El Rey dominated stage racing in the early to mid-90s and he set records galore during his career. He was the only rider to win back-to-back Giro-Tour doubles, the first man to win five straight Tours, and the first winner of the Olympic time trial when the event made its debut at the Atlanta Games.
But two weeks before his win in Atlanta, the immovable rock had been moved, tossed, thrown like a pebble on a beach, when Bjarne Riis crushed the Spaniard with a series of impressive rides at the Tour de France. For the first time since 1990 (although you could perhaps count the 1994 Giro) Indurain had taken a kicking, finishing 11th in a race he had previously won with metronomic ease.
“He’d been on a downer since the beginning of that year’s Tour,” said writer William Fotheringham, who covered both the Tour and Atlanta Games that year.

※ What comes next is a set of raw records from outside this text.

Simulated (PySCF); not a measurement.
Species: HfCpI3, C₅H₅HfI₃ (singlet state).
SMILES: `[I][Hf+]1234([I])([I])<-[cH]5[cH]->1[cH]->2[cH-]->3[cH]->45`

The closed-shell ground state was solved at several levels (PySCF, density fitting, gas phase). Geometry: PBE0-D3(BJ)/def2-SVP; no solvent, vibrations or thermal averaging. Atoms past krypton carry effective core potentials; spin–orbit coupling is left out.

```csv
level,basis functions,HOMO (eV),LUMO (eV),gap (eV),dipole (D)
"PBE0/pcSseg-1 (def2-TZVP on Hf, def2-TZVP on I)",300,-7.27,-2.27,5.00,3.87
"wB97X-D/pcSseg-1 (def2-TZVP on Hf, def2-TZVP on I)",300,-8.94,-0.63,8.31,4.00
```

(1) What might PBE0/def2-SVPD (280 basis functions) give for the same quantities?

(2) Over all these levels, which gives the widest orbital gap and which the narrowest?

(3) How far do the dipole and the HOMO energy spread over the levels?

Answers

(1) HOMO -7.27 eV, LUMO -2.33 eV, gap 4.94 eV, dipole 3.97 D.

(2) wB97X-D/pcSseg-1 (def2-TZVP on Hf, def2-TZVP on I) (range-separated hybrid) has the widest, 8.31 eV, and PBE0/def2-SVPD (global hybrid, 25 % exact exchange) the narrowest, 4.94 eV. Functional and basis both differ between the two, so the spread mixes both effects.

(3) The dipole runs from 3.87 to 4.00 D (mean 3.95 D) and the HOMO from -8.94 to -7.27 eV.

“It meant that the Olympics had this rather intriguing aspect to it. We didn’t know if Indurain was finished or if he’d bounce back. We all knew he was an incredible rider against the clock but with Indurain you never really knew what he was thinking.”
Indurain’s Tour time trials had yielded mixed results. On a gloomy night in Holland at the start of the race he’d lost valuable seconds to his rivals in the prologue. As he slumped against his Banesto team bus perhaps he already knew that he remaining weeks would see him slip from his Tour throne. At Val-d’Isere he could only manage 5th, but on the penultimate stage he reminded everyone of his class by taking second. A baby-faced Jan Ullrich won the stage.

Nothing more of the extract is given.